On Monday, February 11, 2019 7:30:42 PM CET Pádraig Brady wrote:
> On 11/02/19 03:50, Kamil Dudka wrote:
> > I think that the information in xattr.conf is correct.  system.nfs4_acl is
> > really an attribute one wants to copy when trying to preserve permissions.
> 
> Right. What I was getting at was attr_copy_file() from libattr seems
> to skip all entries in xattr.conf by default. I need to dig in to
> see what's preserving system.posix_acl_access (these might be
> implicitly generated upon attr reading for example).

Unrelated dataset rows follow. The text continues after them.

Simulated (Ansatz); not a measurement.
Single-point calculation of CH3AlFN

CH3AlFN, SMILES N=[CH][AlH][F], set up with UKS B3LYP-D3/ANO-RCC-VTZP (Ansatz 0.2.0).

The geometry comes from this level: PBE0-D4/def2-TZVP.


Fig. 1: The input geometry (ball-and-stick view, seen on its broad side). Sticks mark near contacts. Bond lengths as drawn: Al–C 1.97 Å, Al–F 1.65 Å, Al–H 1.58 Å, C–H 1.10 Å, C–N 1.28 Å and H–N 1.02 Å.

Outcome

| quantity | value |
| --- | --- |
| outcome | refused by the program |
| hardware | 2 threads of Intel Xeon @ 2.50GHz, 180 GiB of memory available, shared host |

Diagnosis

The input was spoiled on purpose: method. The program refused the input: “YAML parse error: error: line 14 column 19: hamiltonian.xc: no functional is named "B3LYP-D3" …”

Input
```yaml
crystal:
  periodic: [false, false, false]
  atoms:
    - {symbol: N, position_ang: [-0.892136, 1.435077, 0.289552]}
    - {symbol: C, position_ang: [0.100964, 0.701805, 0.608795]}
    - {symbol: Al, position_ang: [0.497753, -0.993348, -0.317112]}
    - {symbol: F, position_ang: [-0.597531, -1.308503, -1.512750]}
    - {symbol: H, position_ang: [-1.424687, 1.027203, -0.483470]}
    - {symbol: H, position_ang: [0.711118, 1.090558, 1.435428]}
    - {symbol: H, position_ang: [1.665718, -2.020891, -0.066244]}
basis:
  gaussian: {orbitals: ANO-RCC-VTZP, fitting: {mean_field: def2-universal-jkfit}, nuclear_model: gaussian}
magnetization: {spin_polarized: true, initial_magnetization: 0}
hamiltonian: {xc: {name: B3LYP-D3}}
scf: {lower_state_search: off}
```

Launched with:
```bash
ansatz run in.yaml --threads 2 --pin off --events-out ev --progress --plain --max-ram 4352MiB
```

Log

I do not know the reasoning behind the default behavior of attr_copy_file().
There is a comment before the function definition but it does not talk about
NFSv4 ACLs:

http://git.savannah.nongnu.org/cgit/attr.git/tree/libattr/attr_copy_file.c?id=cb4786f1#n54

> My question was why does coreutils need to explicitly handle
> the nfs4 acls if it doesn't need to handle the posix ones.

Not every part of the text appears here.